Somehow, I lost the t-shirt a few days later. You have no idea how sad this made me.
Anyway. We explored the expo for a bit, looking for the career pavilion, but apparently this year it was being held in West hall. We were not aware of this.
But regardless. To the career pavilion we went! I visited the Funzio booth, the Riot booth, the Kabam booth, and Valve's mini booth. There wasn't anyone at Funzio who could look at my portfolio then - same for the Kabam booth - but Riot was AWESOME. I spoke with two character artists, both who were very informative and friendly. They loved my work (especially Odysseus! He was very popular) but of course they wanted to see more characters for Riot specifically. I told them about an idea I had for a character skin/revision of one of their existing Champions. They said they'd love to see that, too! I mentioned a Ringling alumnus who currently worked at Riot, and they recognized him. They took all three of my different business cards.

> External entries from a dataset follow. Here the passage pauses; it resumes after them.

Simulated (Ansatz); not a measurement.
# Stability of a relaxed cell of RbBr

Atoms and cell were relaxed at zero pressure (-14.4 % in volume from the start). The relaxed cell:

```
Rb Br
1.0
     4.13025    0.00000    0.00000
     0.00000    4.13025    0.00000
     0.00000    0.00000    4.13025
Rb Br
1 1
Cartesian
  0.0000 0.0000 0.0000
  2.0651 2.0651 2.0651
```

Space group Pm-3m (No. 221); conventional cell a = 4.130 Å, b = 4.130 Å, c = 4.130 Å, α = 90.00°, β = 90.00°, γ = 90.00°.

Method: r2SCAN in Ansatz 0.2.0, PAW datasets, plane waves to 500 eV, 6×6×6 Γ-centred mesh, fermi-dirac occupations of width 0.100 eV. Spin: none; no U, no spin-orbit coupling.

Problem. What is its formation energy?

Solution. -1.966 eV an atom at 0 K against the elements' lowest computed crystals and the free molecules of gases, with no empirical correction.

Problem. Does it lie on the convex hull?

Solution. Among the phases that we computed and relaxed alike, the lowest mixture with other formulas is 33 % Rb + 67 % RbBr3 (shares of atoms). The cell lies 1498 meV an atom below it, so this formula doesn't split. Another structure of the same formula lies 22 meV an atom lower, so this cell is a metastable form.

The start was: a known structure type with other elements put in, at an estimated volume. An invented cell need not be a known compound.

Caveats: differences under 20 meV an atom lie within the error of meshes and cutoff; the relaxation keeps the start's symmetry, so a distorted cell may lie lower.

The Valve booth had a programmer there to look at our work initially, and put our names into their schedule for one-on-one 15 minute sessions. As I was waiting in line for that, I met a writer, and also spoke with two programmers in the waiting area, and a music/sound composer. All very cool! It's amazing how well we could all relate, even though our fields were vastly different. We all needed to make considerations about functionality and aesthetics, we all needed knowledge of the human psyche, and we all loved Skyrim. Boo-yah.
The actual Valve session went very well. The artist I talked with was extraordinarily knowledgeable about aesthetics and design. He especially loved that I could take something from concept all the way to a fully textured, rigged, and animated 3D model. Valve employees need to have a very wide range of skills, so this part of my portfolio intrigued him the most. He knew I was still a student - especially after he saw my badge (argh) - but said if I kept going, Valve may be a real possibility for me in the future. Going up against seasoned professionals is tough, though. I need to get experience under my belt first.
He gave me a good piece of advice. As I'm creating something, anything, I should show it to people before I get in too deep, and ask them "What do you see?" Their impression will let me know whether or not my ideas are communicating. I'll have to keep this in mind.
After lunch, I gave the Blizzard booth a visit upon noticing an opportunistically short line. Luckily enough, Ben Thompson was there doing portfolio reviews. He reviewed my portfolio last year - he'd be a great person to talk to and see if I made any progress. At first, he didn't recognize me... Not until I mentioned our very specific conversation over Wayne Barlowe's creature designs and alien concepts. Once I said that, he remembered me right away. He looked over my portfolio and told me he was much more impressed this year. He could tell that I was pursuing what I loved doing, not just what I was told to do, and said it showed in the quality and passion of the work itself. In particular, he liked the first image best - this guy:
I told him it was still a work in progress. In fact, I've been stuck on this image for over a year. He gave me a TON of great advice for this picture. He gave me the names of some illustrators I should look at, gave me notes on composition, and told me how to play with the god-rays to make this piece shine. He drew on sticky notes and let me keep them.
To finish the day off, we went to the Awards Ceremony. It was hilarious and a lot of fun. I remember last year's being a bit more loose, but regardless, I'm so glad Portal 2 got the awards it did. I also wrote down all the indie games from the nominations that I wanted to play! So many.. @_@
We decided to get a fancy dinner from the Cheesecake Factory after that. I got extremely tired, unfortunately, especially after seeing the dauntingly huge size of the salad I ordered. Disgustingly large. The day ended on an exhausted note and I did not get much sleep.